Ad Platform
Walk through a complete ad platform design, from a basic campaign CRUD service to a two-stage retrieval-scoring pipeline serving the best ad per impression in under 100ms at 10B daily impressions, with smooth budget pacing and reliable attribution.
What is an ad management and serving system?
An ad management and serving system connects advertisers with users by selecting the best-matching creative per impression in under 100ms. The engineering challenge is the selection pipeline: thousands of campaigns compete for every impression and the winner must be chosen by relevance, bid, and remaining budget in single-digit milliseconds. This question tests candidate-retrieval data structures, budget pacing with distributed counters, high-throughput event ingestion, and delayed attribution, making it one of the richest hard-tier system design questions.
Functional Requirements
Core Requirements
- Advertisers can create campaigns with targeting criteria (demographics, interests, keywords), daily and total budgets, a schedule, and creative assets (image, headline, CTA, destination URL).
- When a user's feed loads, the system selects the best-matching ad(s) to show in under 100ms.

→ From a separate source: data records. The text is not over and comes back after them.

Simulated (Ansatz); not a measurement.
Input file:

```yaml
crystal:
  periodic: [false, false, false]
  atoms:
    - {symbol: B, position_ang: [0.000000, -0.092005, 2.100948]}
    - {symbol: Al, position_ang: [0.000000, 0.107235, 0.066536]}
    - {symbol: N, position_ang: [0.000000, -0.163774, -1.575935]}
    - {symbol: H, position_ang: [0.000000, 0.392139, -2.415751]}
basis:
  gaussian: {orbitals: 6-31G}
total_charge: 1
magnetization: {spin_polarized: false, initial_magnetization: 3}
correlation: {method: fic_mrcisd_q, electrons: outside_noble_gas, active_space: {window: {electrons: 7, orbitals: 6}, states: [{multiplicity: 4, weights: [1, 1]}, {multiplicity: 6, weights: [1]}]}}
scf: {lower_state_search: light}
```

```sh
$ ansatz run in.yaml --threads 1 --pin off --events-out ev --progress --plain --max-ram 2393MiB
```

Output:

- Ad impressions and clicks are recorded and attributed to campaigns without data loss.
- Advertisers can view spend, impressions, clicks, and conversion dashboards, updated within minutes.
Below the Line (out of scope)
- ML model training for click-through-rate (CTR) prediction.
- Real-time bidding (RTB) with external demand-side platforms (DSPs).
- Billing, invoicing, and payment processing.
- Content review and brand safety moderation.
The hardest part in scope: Selecting the best ad per impression in under 100ms. With tens of thousands of active campaigns and complex targeting predicates, a naive database scan fails immediately. The selection pipeline needs a candidate retrieval stage (milliseconds, coarse) followed by a scoring stage (ranks by expected revenue per impression).
ML model training is below the line because it is a data-infrastructure problem separate from serving. The serving layer consumes a pre-trained CTR model as a black box. To add training, I would ship impression and click events to a feature store (Feast), run periodic training jobs with Spark or XGBoost, and deploy model artifacts to a model registry read by the scoring service.
RTB is below the line because it introduces sub-50ms latency budgets, the OpenRTB protocol, and external DSP integrations. To add RTB, the selection response from the first-party serving layer would be submitted as a floor price in an exchange auction alongside bids from external DSPs.
Billing does not change the serving path and is handled by a standalone billing service. A billing service would accumulate spend debits against a prepaid credit ledger and pause campaigns when the balance reaches zero.
Content review is below the line because moderation requires human reviewers or a specialized ML classifier and does not affect the serving hot path. To add it, new campaigns would route through a content classification service before transitioning from pending_review to active.
Non-Functional Requirements
Core Requirements
- Selection latency: Ad selection completes in under 100ms p99. The user's feed must not block on ad selection.
- Scale: 10 billion impressions per day, approximately 120,000 impression requests per second at peak. Click rate is typically 1 to 2 percent, giving 100 to 200 million clicks per day.
- Budget accuracy: A campaign's daily spend never exceeds its budget by more than 5%. Overspend protection is a contractual obligation with advertisers.
- Event durability: Impressions and clicks are captured with at-least-once delivery. Kafka retains events for 7 days for replay; acceptable duplicate rate after deduplication is under 0.01%. Losing an event is worse than recording it twice.
- Reporting freshness: Campaign dashboards reflect spend and engagement within 5 minutes. Exact real-time is not required; billing reconciliation runs hourly.
- Availability: 99.99% uptime for ad selection. Missing an impression is a direct revenue loss event. The serving path needs active-active multi-region deployment.
Below the Line
- Sub-10ms ad selection (would require on-device ML and edge-cached candidate sets)
- Exactly-once event delivery end-to-end (at-least-once with idempotent deduplication is sufficient and far cheaper)
Read/write ratio: For every campaign created, tens of millions of impression requests are evaluated against it. The serving path dwarfs campaign management by a factor of 10 million or more. Optimize for serving latency and throughput; campaign CRUD is a rounding error.
Under 100ms selection latency means a full database scan over all active campaigns is never viable at 120K requests per second. Even a 1ms per-request overhead against a single database creates a bottleneck no single instance can absorb. The selection tier must operate from in-memory data structures pre-loaded from the campaign store.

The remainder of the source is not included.